As well as the scrapping of One North East, the body that helped set up and support NEPIC, we have now seen the abrupt end to the emergency package devised for Teesside in the wake of steel job losses. It targeted jobs growth in the chemicals sector as an alternative to steel jobs. That scheme has been axed, even though it is still allocating work and has £18 million in uncommitted funds that could have been used to support and enhance the objectives of NEPIC member companies.

Now we hear that a long-standing and successful job-creation fund, which over the past decade has helped to create many hundreds of thousands of jobs in areas such as the north-east, is to be axed by stealth. That fund, the grants for business investment scheme, has been—under its own name of regional selective assistance—responsible in the north-east for pumping £112 million into poorer parts of the region and for helping to create 25,000 jobs.

Jim Shannon Portrait Jim Shannon
- Hansard - - - Excerpts

Does the hon. Gentleman agree that we need to foster opportunities for young people, especially when unemployment among young people has reached 951,000, the highest it has ever been? One in four people between 16 and 25 years old are out of work, and there is a need to create opportunity for young people.

Tom Blenkinsop Portrait Tom Blenkinsop
- Hansard - -

I wholeheartedly agree. Indeed, the grants for business investment scheme helped deal with that problem.

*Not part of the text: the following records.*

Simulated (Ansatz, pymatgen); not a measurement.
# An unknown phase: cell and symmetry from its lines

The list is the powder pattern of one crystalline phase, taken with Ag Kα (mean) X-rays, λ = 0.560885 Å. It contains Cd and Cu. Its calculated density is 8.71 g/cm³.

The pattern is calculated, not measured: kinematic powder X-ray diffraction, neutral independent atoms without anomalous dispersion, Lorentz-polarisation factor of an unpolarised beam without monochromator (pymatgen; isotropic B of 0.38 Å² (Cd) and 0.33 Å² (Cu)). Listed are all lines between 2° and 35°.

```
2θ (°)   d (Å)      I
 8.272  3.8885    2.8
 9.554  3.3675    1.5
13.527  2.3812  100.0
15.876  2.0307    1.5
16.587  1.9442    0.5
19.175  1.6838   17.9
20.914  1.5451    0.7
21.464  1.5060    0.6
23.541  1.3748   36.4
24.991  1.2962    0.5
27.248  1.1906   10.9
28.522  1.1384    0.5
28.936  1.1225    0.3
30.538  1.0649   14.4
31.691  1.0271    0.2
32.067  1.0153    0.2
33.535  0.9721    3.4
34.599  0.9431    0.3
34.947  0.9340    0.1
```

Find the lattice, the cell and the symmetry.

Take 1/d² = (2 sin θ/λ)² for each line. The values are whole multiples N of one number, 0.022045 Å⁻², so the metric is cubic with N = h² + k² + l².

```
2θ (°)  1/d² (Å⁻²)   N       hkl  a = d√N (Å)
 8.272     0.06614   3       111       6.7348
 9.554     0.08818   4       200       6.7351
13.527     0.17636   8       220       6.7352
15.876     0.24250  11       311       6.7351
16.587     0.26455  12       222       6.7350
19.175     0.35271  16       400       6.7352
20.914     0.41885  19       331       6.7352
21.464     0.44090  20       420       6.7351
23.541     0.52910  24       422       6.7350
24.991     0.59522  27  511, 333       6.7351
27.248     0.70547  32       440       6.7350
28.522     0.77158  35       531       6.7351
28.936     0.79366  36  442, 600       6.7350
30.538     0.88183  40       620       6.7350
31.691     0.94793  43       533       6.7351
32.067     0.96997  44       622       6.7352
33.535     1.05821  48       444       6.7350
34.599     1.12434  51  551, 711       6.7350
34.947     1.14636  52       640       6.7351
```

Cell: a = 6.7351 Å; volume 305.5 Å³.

In various forms and under successive Governments, the scheme has been in place since the late 1960s. It survived the Heath years, the 1970s Labour Governments and even the Thatcher and Major years and the most recent round of Labour Government. Despite differences on economic policy, all those Administrations recognised the value of regional selective assistance. It was a genuine central-local partnership, handled by the Department for Trade and Industry and then by Department for Business, Innovation and Skills’ offices in London, but its decisions were guided by a regional evaluation board made up of regional businessmen and women. A measure of its success was its crucial role in bringing Nissan to the north-east in the 1970s. More recently, it helped Teesside to secure jobs in the offshore engineering sector and underpinned the decision to rebuild the SABIC Wilton site catalytic kraken, currently the single-most important plant on the Wilton site.

What is worse, and what puts us at even more of a disadvantage, is that the scheme will close only in England; Scotland and Wales will keep it and be able therefore to compete directly with the north-east for a position of advantage. It is tragic that the scheme will go, because it will only put more pressure on the hopelessly oversubscribed and underfunded regional growth fund, which seems to be the Government’s sole contribution to regional economic growth. The RGF, which has about £300 million to allocate, has already had bids from throughout the region, from Berwick in the north to Boulby in the south, topping £3 billion.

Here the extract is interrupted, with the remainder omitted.